Basically I tried to partition the table by month and then inserted all the data (in the order of 10^9 rows). The typical query that is executed is filtering on license_id and some date range. E.g.

WITH filtered_order_with_returns AS (
    SELECT 
        ...
    FROM order_with_returns or
    WHERE license_id = 'abc' AND (date::date BETWEEN '2023-10-01'::date AND '2023-10-31'::date) 
)
SELECT ... <bunch of aggregations on data from filtered_order_with_returns CTE> ...

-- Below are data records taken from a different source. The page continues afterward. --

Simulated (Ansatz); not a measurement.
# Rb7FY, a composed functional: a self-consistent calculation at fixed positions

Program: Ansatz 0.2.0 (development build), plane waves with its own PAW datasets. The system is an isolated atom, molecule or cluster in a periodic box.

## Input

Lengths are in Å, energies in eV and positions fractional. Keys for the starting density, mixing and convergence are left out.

What I would expect the query planer to do, to only scan stuff from the October partition but instead I see this:

  CTE filtered_order_with_returns
  ->  Gather  (cost=1000.14..6218934.03 rows=332 width=181) (actual time=33477.287..34017.848 rows=1430 loops=1)
      Workers Planned: 2
      Workers Launched: 2
      ->  Parallel Append  (cost=0.14..6217900.83 rows=148 width=181) (actual time=22617.904..22975.694 rows=477 loops=3)
            ->  Parallel Index Scan using order_with_returns_order_id_license_id_date_add_idx36 on order_with_returns_2024_01 orv_37  (cost=0.14..9.13 rows=1 width=408) (actual time=0.004..0.004 rows=0 loops=1)
                  Index Cond: (license_id = 'abc'::text)
                  Filter: (((date)::date >= '2023-10-01'::date) AND ((date)::date <= '2023-10-31'::date))
            ->  Parallel Index Scan using order_with_returns_order_id_license_id_date_add_idx37 on order_with_returns_2024_02 orv_38  (cost=0.14..9.13 rows=1 width=408) (actual time=0.003..0.003 rows=0 loops=1)
                  Index Cond: (license_id = 'abc'::text)
                  Filter: (((date)::date >= '2023-10-01'::date) AND ((date)::date <= '2023-10-31'::date))
... <scans through all partitions>

This is not the behavior I hoped for and especially in terms of performance (> 30s) still very disappointing. I want to understand why the planner is not smart enough to utilize the partitioned nature of this table. What a tried so far in terms of debugging, was

  1. limiting the WHERE filter to one specific date but I still get the same result
  2. trying a SET LOCAL enable_partitionwise_aggregate = on; in the same transaction to see whether this is connected to the aggregation that is performed in the query

Might this be related to the fact that I cast "date" to date and that the "date" column is a timestamptz type of field? Could I help the planner to find the right partition by adding constraint checks to each partition?


Solution

  • date is not the same as date::date, and since you partitioned by date, PostgreSQL cannot use partition pruning. Simple as that.

    Two suggestions:

    1. Try this equivalent condition:

      SELECT ...
      FROM order_with_returns
      WHERE license_id = 'abc'
        AND date >= '2023-10-01 00:00:00'
        AND date < '2023-11-01 00:00:00'
      

      (If you are using timestamp with time zone, you may want to add a timezone.)

    2. Don't name columns date if they aren't, and don't use SQL keywords as identifiers to begin with.